Another city gate, the Porte Cabirole, still keeps the flame of mediævalism alive; and, near by, is the most interesting architectural bit of all, a diminutive, detached tower-stairway, dating at least from the fifteenth century. It is an admirable architectural note, quite in contrast with all the grimness and sadness of the rest of the ruins.
Opposite the entrance to the walled city is a curious monumental gateway, better described as a barbacane, or perhaps a great watch-tower, through which one has still to pass. The upper town had no source of water supply, so a well was cut down in the rock, and this tower served as its protection. There is another gate, still, in the encircling city walls, the third, the Porte de Herrison. After this, in making the round, one comes again to the Porte Majou, by which one entered.

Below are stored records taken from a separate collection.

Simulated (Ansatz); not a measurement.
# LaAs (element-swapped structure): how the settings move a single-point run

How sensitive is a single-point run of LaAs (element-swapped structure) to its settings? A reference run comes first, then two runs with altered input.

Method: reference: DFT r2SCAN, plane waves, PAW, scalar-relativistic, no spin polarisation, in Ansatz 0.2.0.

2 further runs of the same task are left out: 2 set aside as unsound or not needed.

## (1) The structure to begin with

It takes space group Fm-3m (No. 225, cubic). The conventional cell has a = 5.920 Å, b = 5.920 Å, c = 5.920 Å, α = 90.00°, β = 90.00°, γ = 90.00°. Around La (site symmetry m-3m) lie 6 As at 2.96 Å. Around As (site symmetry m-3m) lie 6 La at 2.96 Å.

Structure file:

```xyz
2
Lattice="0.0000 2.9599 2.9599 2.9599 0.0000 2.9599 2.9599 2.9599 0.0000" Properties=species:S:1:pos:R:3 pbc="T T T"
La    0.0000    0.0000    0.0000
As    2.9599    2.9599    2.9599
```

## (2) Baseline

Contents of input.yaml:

Rising high above all, on the top of the hill, as does the tower of the abbey on St. Michel’s Mount, is the great, grim, newly coiffed tower of the cathedral of St. Bertrand, one of the most amply endowed and luxuriously installed minor cathedrals in all France. Its description in detail must be had from other works. It suffices here to state that the cathedral is of the town, and the town is of it to such an intermingled extent that it is almost impossible to separate the history of one from that of the other. The site of the cathedral is that of the old Roman citadel. Of the edifice built by St. Bertrand nothing remains but the first arches of the nave and the great westerly tower, really more like a donjon tower than a church steeple. In fact it is not a steeple at all. The whole aspect of St. Bertrand de Comminges, the city, the cathedral and the surroundings is militant, and looks as though it might stand off an army as well as undertake the saving of men’s souls.
The altar decorations, sculptured wood and carved stalls of the interior of this great church are very beautiful. Its like is not to be seen in France outside of Amiens, Albi and Rodez. The cloister, too, is superb.
The happenings of the city since its reconstruction were not many, save as they referred to religion. Two bishops of the see became Popes, Clement V and Innocent VIII. The end of the sixteenth century brought the religious wars, and Huguenots and Calvinists took, and retook, the city in turn. With the Revolution came times nearly as terrible; and, in the new order of things following upon the Concordat, the bishopric was definitely suppressed. The few hundred inhabitants of to-day live in a city almost as dead as Pompeii or Les Baux.
The word Comminges signifies an assembly inhabited by the Convenæ in the time of Cæsar. The inhabitants of feudal times were known as Commingeois. “The Commingeois are naturally warriors,” wrote St. Bertrand de Comminges, and from this it is not difficult to follow the evolution of their dainty little feudal city, though difficult enough to find the reason for its practical desertion to-day.
The Comtes de Comminges were an able and vigorous race, if we are to believe the records they left behind. There was one, Loup-Aznar, who lived in 932, who rode horse-back at the age of a hundred and five, and one of his descendants was married seven times. It was a Comte de Comminges, in the time of Louis XIV, who was compared by that monarch to a great cannon ball, whose chief efficiency was its size. Subsequently cannon balls, in France, came to be called “Comminges.” Not a very great fame this, but still fame, and it was still for their warlike spirit that the Commingeois were commended.
Jean Bertrand, a one-time Archbishop of Comminges, became a Cardinal of France upon the recommendation of Henri II. The king afterwards confessed that he was persuaded to urge his appointment by Diane de Poitiers, who was distributing her favours rather freely just at that time.
The “Mémoires du Comte de Comminges” was the title borne by one of the most celebrated works of fiction of the eighteenth century—a predecessor of the Dumas style of romance. It is a work which has often been confounded by amateur students of French history with the “Mémoires de Philippe de Commines,” who lived in another era altogether. The former was fiction, pure and simple, with its scene laid in the little Pyrenean community, while the latter was fact woven around the life of one who lived centuries later, in Flanders.